Step 5: Restating income statement and balance sheet
I found it quite easy restating my financial statements and only required to look up the notes of my annual reports a couple of times. I did find myself going between operating and financial income when it came to the exchange differences on translating foreign controlled entities. I chose to class it as operating income as it is the currency exchange difference on their operations in Singapore. I also wanted to explore what “Other Income” consisted of and discovered it was made up of government/state assistance and rental rebates.
Step 6: Chapter 4
Abnormal earnings are the balance of earnings left behind after the required rate of return of investors equity is deducted. The calculation uses return on equity which can only be calculated using figures from past financial years. Is it possible to predict what abnormal earnings will be in the future? I imagine a lot of environmental and industry factors would affect future abnormal earnings which can’t always be predicted. What factors can affect a firm’s income which in turn affects its abnormal earnings?
By restating a firm’s balance sheet between operating and financial activities we can then determine the value of Net Operating Assets (NOA) and Net Financial Assets (NFA) or Net Financial Obligations (NFO) if the firm has more debt than assets, which can assist with determining the liquidity of the firm. Are there other ways of determining the liquidity of a firm? There are many ratios we have used in past units, but which ones are best for examining our firm? It might pay for me to brush up on my knowledge of ratios so I can understand this better.

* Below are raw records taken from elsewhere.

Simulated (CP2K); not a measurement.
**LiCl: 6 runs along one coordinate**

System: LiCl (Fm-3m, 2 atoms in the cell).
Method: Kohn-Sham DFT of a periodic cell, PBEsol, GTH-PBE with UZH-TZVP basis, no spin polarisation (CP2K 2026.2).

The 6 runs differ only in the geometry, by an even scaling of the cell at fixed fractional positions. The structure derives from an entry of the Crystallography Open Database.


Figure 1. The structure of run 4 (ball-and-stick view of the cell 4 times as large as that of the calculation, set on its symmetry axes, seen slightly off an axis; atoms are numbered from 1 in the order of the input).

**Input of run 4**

Operating assets of a firm do not need to be funded by equity investors alone. There are many ways operating assets can be acquired such as through creditors and debt. I am looking forward to analysing Academies Australasia to see how their operating assets are funded. Will this be similar to the operating assets at Townsville Cath Ed and it’s 29 schools? We receive funding from various Government agencies along with other grants available to improve schools and assist the learning our students receive. We also charge tuition fees and numerous other levies to keep schools running efficiently and to purchase assets.
When it comes to profitability of a firm it is easy to understand that the use of the profit margin ratio would indicate whether a firm is selling its goods or service at a high enough rate to cover its expenses and end with a profit. What does this mean for a firm that has a negative profit margin? How long could a firm sustain this and stay in business? It is the same concept with our daily lives and the lifestyle we lead. If we do not earn a high salary, then can we really afford to buy a luxury car? Although we could get a loan, can we afford the repayments when they are due? I would think not. A lot of people now have the means to get themselves into debt very quickly. I was shopping with my then 15-year-old and when we went to the counter to pay for her items, the sales assistant asked if she wanted to put the purchase onto After pay. I quickly said “NO”. It shocked me they would offer that to someone so young.
I understand how return on equity (ROE) is calculated and that financial leverage (FLEV) and operating spread (SPREAD) along with return on net operating assets (RNOA) can affect the return value of ROE however I am struggling put this into words. While I am analysing my firm, I’m sure this will come more naturally, and I will be able to explain my understanding of these components and the importance it has on a firm.
Mandy, your draft work is really good. Interesting read.
I can’t work the link to your ratios so haven’t been able to have a look at your spreadsheet. But what I can see on your blog is great.